Page 1 of 1

UTF-8 and other encoding improvements

Posted: Thu Jan 05, 2012 12:28 pm
by Hyvätti
Hi,

In order to get a translation and email piping and email sending working with UTF-8, I'm in a process of improving the encoding support of HESK 2.3. Getting all email headers working will take a little more effort, but anyway here's what I got so far. Outgoing Subject: line is fixed. Incoming From: address person name containing non-ASCII chars is still not done. The HTTP header changes allow UTF-8 charset to work in all PHP environments, servers and browsers.

My plan is to create also Finnish translations. 70% done. Will post later this spring.

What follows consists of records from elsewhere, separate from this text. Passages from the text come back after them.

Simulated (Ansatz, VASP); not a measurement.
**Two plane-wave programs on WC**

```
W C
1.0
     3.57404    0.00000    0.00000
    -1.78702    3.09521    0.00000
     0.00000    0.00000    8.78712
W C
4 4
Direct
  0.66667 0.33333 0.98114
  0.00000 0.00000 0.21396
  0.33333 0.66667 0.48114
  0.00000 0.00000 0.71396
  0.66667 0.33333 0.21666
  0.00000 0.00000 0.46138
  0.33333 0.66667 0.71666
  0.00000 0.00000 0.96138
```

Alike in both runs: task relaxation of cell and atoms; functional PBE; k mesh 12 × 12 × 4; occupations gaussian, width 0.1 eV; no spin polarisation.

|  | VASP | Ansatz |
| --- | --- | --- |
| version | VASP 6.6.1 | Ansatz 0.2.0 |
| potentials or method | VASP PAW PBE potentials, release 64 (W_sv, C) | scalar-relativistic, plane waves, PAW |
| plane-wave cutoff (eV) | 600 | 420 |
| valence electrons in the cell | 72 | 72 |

The code below probably does not copy right, so get your patch from http://www.iki.fi/hyvatti/sw/hesk23-a.diff

Code: Select all

diff -ru /tmp/h/inc/email_functions.inc.php ./inc/email_functions.inc.php
--- /tmp/h/inc/email_functions.inc.php	2011-10-19 19:08:58.000000000 +0300
+++ ./inc/email_functions.inc.php	2012-01-05 08:42:37.320663615 +0200
@@ -48,6 +48,12 @@
 function hesk_mail($to,$subject,$message) {
 	global $hesk_settings, $hesklang;
 
+    $subject2 = quoted_printable_encode($subject);
+    if ($subject2 != $subject) {
+      $subject2 = str_replace (' ', '_', $subject2);
+      $subject = "=?" . $hesklang['ENCODING'] . "?Q?${subject2}?=";
+    }
+
     /* Use PHP's mail function */
 	if ( ! $hesk_settings['smtp'])
     {
diff -ru /tmp/h/inc/header.inc.php ./inc/header.inc.php
--- /tmp/h/inc/header.inc.php	2011-09-15 21:36:06.000000000 +0300
+++ ./inc/header.inc.php	2011-12-19 07:07:28.107662879 +0200
@@ -35,9 +35,10 @@
 /* Check if this is a valid include */
 if (!defined('IN_SCRIPT')) {die('Invalid attempt');}
 
+header('Content-Type: text/html; charset='.$hesklang['ENCODING']);
 ?>
 <!DOCTYPE html PUBLIC "-//W3C//DTD XHTML 1.0 Transitional//EN" "http://www.w3.org/TR/xhtml1/DTD/xhtml1-transitional.dtd">
-<html xmlns="http://www.w3.org/1999/xhtml" xml:lang="en" lang="en">
+<html xmlns="http://www.w3.org/1999/xhtml" xml:lang="<?php echo $hesk_settings['languages'][$hesk_settings['language']]['folder'] ?>" lang="<?php echo $hesk_settings['languages'][$hesk_settings['language']]['folder'] ?>">
 <head>
 	<title><?php echo (isset($hesk_settings['tmp_title']) ? $hesk_settings['tmp_title'] : $hesk_settings['hesk_title']); ?></title>
 	<meta http-equiv="Content-Type" content="text/html;charset=<?php echo $hesklang['ENCODING']; ?>" />

diff -ru /tmp/h/print.php ./print.php
--- /tmp/h/print.php	2011-09-15 21:36:08.000000000 +0300
+++ ./print.php	2011-12-19 06:58:53.475662759 +0200
@@ -72,6 +72,7 @@
 $sql = "SELECT * FROM `".hesk_dbEscape($hesk_settings['db_pfix'])."replies` WHERE `replyto`='".hesk_dbEscape($ticket['id'])."' ORDER BY `id` ASC";
 $res  = hesk_dbQuery($sql);
 $replies = hesk_dbNumRows($res);
+header('Content-Type: text/html; charset='.$hesklang['ENCODING']);
 ?>
 <!DOCTYPE html PUBLIC "-//W3C//DTD HTML 4.0 Transitional//EN">
 <html>
Hope this helps developers or someone. If you can figure out how person name is decoded correctly from incoming encoded email headers, I would appreciate it.

Regards,
Jaakko
Tel. +358 40 5011222

Re: UTF-8 and other encoding improvements

Posted: Fri Jan 06, 2012 3:04 pm
by Klemen
Thanks for sharing your work.

I plan to move HESK to UTF8 exclusively in the future for all languages (should have done this from the start, would save a lot of trouble). Not sure if version 2.4 will already have this, but definitely will be done.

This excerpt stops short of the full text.